Exhibit 3.3
CERTIFICATE OF AMENDMENT
OF
ARTICLES OF INCORPORATION
OF
OCULUS INNOVATIVE SCIENCES, INC.
Hojabr Alimi and Richard Conley certify that:
1. They are the President and Secretary, respectively, of Oculus Innovative Sciences, Inc., a
California corporation.
2. Article III.A of the Companys Articles of Incorporation is hereby amended to read in its
entirety as follows:
Classes of Stock. The Corporation is authorized to issue two classes of stock to be
designated, respectively, Common Stock and Preferred Stock. The total number of shares which
the Corporation is authorized to issue is one hundred thirty million (130,000,000) shares. Of such
authorized shares, one hundred million (100,000,000) shall be designated as Common Stock and thirty
million (30,000,000) shall be designated as Preferred Stock. Five million five hundred thousand
(5,500,000) shares of the Preferred Stock are designated Series A Preferred Stock and eleven
million two hundred twenty-two thousand, two hundred twenty-two (11,222,222) shares of the
Preferred Stock are designated Series B Preferred Stock. The rights, preferences, privileges and
restrictions granted to and imposed on the Preferred Stock are as set forth below in Article
III(B).
3. The foregoing amendment of Articles of Incorporation has been duly approved by the Board of
Directors of the Corporation.
4. The foregoing amendment of Articles of Incorporation has been duly approved by the required
vote of shareholders in accordance with Sections 902 and 903 of the California Corporation Code.
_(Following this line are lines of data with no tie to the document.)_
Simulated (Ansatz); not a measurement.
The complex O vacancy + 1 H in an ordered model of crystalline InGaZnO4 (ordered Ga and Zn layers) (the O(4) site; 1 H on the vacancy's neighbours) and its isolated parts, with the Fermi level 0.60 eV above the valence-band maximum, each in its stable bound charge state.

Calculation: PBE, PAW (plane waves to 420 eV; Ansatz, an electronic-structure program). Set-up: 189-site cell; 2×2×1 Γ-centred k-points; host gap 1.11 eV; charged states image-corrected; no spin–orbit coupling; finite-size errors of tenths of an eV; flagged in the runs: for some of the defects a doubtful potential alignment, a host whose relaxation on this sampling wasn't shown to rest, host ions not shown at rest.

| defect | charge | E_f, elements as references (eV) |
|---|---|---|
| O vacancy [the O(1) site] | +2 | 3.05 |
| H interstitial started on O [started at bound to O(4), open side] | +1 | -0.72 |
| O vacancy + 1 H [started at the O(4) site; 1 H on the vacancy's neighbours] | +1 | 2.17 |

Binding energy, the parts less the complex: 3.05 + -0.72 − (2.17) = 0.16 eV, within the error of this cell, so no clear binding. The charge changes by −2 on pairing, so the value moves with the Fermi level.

The total number of outstanding shares of each class of the Corporation entitled to vote with
respect to the amendment is 16,758,271 shares of Common Stock, 5,351,244 shares of Series A
Preferred Stock, and 6,443,588 shares of Series B Preferred Stock. The number of shares voting in
favor of the amendment equaled or exceeded the vote required. The percentage vote required was (i)
more than fifty percent (50%) of the outstanding shares of Series A Preferred Stock and Series B
Preferred Stock voting together as a single class, (ii) more than fifty percent (50%) of the
outstanding shares of Series A Preferred Stock voting as a single class, (iii) more than fifty
percent (50%) of the outstanding shares of Series B Preferred Stock voting as a single class, (iv)
more than fifty percent (50%) of the outstanding shares of Common Stock voting as a single class,
and (v) more than fifty percent (50%) of the outstanding shares of Common Stock, Series A Preferred
Stock and Series B Preferred Stock voting together as a single class.